WASHINGTON -- Republican candidates were not asked to address Black Lives Matter or the state of policing in the U.S. during the second GOP debate on Wednesday.
This is disgraceful, given that Black Lives Matter is arguably the most powerful social justice movement to emerge in the last 50 years. Debate co-host and CNN reporter Jake Tapper reportedly said he regrets not addressing the issue:
It's hard to believe there was no time to ask about Black Lives Matter considering that the debate lasted (an exhausting) three hours. Although Sen. Rand Paul and businesswoman Carly Fiorina addressed criminal justice reform it was a short-lived topic of discussion. Tapper then passed the spotlight to debate co-host Hugh Hewitt, who asked about the 11th Amendment.
“It is disappointing that issues related to criminal justice were wholly ignored in CNN's GOP debate, especially given the exceptional length of the debates and the centrality that these issues have had over the past year,” DeRay Mckesson, who has become one of the most prominent voices of the Black Lives Matter movement, told The Huffington Post.

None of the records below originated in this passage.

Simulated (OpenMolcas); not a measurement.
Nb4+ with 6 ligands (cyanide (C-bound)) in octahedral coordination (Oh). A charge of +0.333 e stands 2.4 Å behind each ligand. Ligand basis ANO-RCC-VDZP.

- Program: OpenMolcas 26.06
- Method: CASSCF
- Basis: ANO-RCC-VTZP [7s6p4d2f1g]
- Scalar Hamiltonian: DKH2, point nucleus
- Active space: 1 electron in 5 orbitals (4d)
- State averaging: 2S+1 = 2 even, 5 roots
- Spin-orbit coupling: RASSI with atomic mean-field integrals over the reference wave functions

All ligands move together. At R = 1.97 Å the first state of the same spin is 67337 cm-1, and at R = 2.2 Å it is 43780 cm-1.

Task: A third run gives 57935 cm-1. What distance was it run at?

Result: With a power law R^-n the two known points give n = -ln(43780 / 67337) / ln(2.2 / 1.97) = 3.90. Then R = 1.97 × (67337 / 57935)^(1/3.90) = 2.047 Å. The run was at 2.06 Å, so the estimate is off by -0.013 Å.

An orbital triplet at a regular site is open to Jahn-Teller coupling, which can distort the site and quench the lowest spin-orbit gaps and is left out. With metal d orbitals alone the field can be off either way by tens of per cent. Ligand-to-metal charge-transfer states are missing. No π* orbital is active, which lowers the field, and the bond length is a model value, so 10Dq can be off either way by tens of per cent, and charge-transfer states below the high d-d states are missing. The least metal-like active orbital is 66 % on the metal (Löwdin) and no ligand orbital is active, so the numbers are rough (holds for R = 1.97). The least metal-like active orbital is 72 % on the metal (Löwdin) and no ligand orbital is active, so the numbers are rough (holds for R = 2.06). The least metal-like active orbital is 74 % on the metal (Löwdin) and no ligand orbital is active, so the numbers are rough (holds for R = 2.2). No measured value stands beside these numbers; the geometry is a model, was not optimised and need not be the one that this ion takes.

Fox News' Megyn Kelly, who hosted the first debate, asked about “the biggest civil rights issue of our time.” Granted, Wisconsin Gov. Scott Walker dodged the question, but at least it was on the agenda. CNN dropped the ball here.
The Black Lives Matter movement has accomplished a lot in the past year: It uprooted St. Louis County’s racist municipal court system after the officer who shot and killed unarmed black teen Michael Brown wasn’t indicted, has pressured the news media to ensure more nuanced coverage of police violence against black people, and got the wealth gap disparity between black families and other Americans to become a Democratic campaign issue.
Activists within the movement also launched Campaign Zero last month, which is a comprehensive set of policy demands at the federal and state level. The policy platform aims to reform existing structural issues within law enforcement agencies and put in place new systems to end police violence against black Americans.
Failing to address these systemic issues shows just how disconnected the GOP is from Black Lives Matter, what the movement is asking for and the reality of having black skin in America.